The FPS that gives you an instagib chainsaw leg just keeps getting better
Over-the-top retro shooter Turbo Overkill’s second act adopted a “more is more” approach to following up its fantastic first impression—new movement tech like a snappy grappling hook, more enemies, fresh upgrades, and new weapons filling out the number row all the way to the zero key. I initially wasn’t sure how developer Trigger Happy could keep building on that in the game’s third and final episode, but a two-level preview has me confident that they’ll stick the landing.

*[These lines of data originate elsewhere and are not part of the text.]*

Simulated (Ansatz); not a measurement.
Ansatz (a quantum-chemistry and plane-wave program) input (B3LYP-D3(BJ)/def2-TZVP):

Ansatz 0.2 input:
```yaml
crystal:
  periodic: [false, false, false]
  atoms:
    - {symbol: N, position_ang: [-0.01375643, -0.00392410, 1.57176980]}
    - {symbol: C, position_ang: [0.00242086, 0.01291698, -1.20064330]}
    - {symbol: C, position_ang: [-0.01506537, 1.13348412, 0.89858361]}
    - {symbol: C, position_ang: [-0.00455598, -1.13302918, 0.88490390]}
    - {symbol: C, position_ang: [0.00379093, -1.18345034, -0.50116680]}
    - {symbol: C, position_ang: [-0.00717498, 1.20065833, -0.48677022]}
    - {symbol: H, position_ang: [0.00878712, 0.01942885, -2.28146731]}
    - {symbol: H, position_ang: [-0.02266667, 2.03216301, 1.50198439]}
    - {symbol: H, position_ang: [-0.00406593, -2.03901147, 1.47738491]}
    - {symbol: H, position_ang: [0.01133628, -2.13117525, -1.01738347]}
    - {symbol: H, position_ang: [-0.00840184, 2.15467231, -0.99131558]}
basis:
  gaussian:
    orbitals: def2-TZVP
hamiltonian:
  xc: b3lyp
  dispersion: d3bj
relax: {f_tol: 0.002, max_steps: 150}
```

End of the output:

In the wide world of throwback FPSes, Turbo Overkill isn’t actually throwing it back too far. Though its creators have roots in the Doom modding scene, Turbo Overkill feels like a successor to Doom Eternal in a similar way to New Blood’s Ultrakill. Its high-flying combat is bolstered by a bevy of movement options, with the star of the show being a tacticool FPS crouch slide you can drop into at any time with Ctrl—oh, and protagonist Johnny Turbo’s chainsaw leg will launch you at Mach speed and instagib everything in front of you. It feels phenomenal, and always leaves the control key my main way of interacting with this world.
Episode 3: Part 1’s preview didn’t surprise me with any new mechanics like Episode 2’s smorgasbord of new toys, but it’s shaping up to be a nice final exam for everything we’ve learned—a protracted final level where every one of these mechanics is in play at all times. I found a marked, but not overwhelming increase in difficulty, and I was using every one of these weapons to its fullest. I was getting into a groove of selecting the weapons on keys seven, eight, and nine by muscle memory, I never do that in an FPS! In other games it’s always more of a deliberate “oh bother, which button is the Thagomizer Multi-Plas Uber Launcher again?”
The first level of the preview, Scrapyard, is above average for the broader field of FPSes but just par for Turbo Overkill—the fights were great, and the level just twisty and surprising enough. Turbo Overkill trades in overwhelming sci-fi vistas, with most of Episode 1 having a permanent skybox that looked like Ilium from Mass Effect 2, so hanging out in a dump didn’t immediately light my world on fire in the same way.
Still, those fights won me over, with the highlights being a particularly massive arena that hosted a multipart wave battle featuring nearly every enemy type introduced in Turbo Overkill so far, as well as a smaller battle in a more constrained, complicated space. You have to duck and weave around spinning blade traps in this claustrophobic room while limited to only your two different flavors of machine gun—Episode 2 introduced “corruption zones” where your entire arsenal gets locked down save for one or two guns, and I think this is a great way to change up the pace of play. But maybe I was just grateful to not have to stretch my index finger all the way to the seven key for my plasma rifle for a few minutes.
If Scrapyard was just a pretty good level, the second I previewed, Infestation, was a real heater. The best Turbo Overkill levels run long, changing things up multiple times throughout and making you constantly question just how much more level there could be. Infestation starts with some linear shooting and platforming over a massive sci-fi battle set piece in the background before transitioning to a mini collectathon in a semi-open destroyed city.
Next, you hop into your hovercar/AI butler for one of Turbo Overkill’s Descent-style six degrees of freedom sections, descending into the bowels of the city to destroy the Shoggoth-style critter infesting it. The level concludes with a final on-foot section deep underground, complete with a tricky, delightful bastard of a wave battle on the ledges surrounding a bottomless pit. I found it fun and surprising, and I loved how it just kept going. I figured finding all the glowing purple eyeballs in the destroyed, Doom 2 Hell on Earth hell city had me close to the end, but nope, just the halfway point: time for a womb level in the guts of a great leviathan.
Infestation rocks, and this vision of Episode 3-as-final exam—throwing everything at me in a single 30 minute level—represents everything I’ve come to love about Turbo Overkill. Episode 3 has the makings of a killer conclusion for this standout FPS, and you can play its first half right now: Apogee and Trigger Happy have shadow dropped Episode 3: Part 1, and you can grab Turbo Overkill in early access for $20 on Steam and GOG.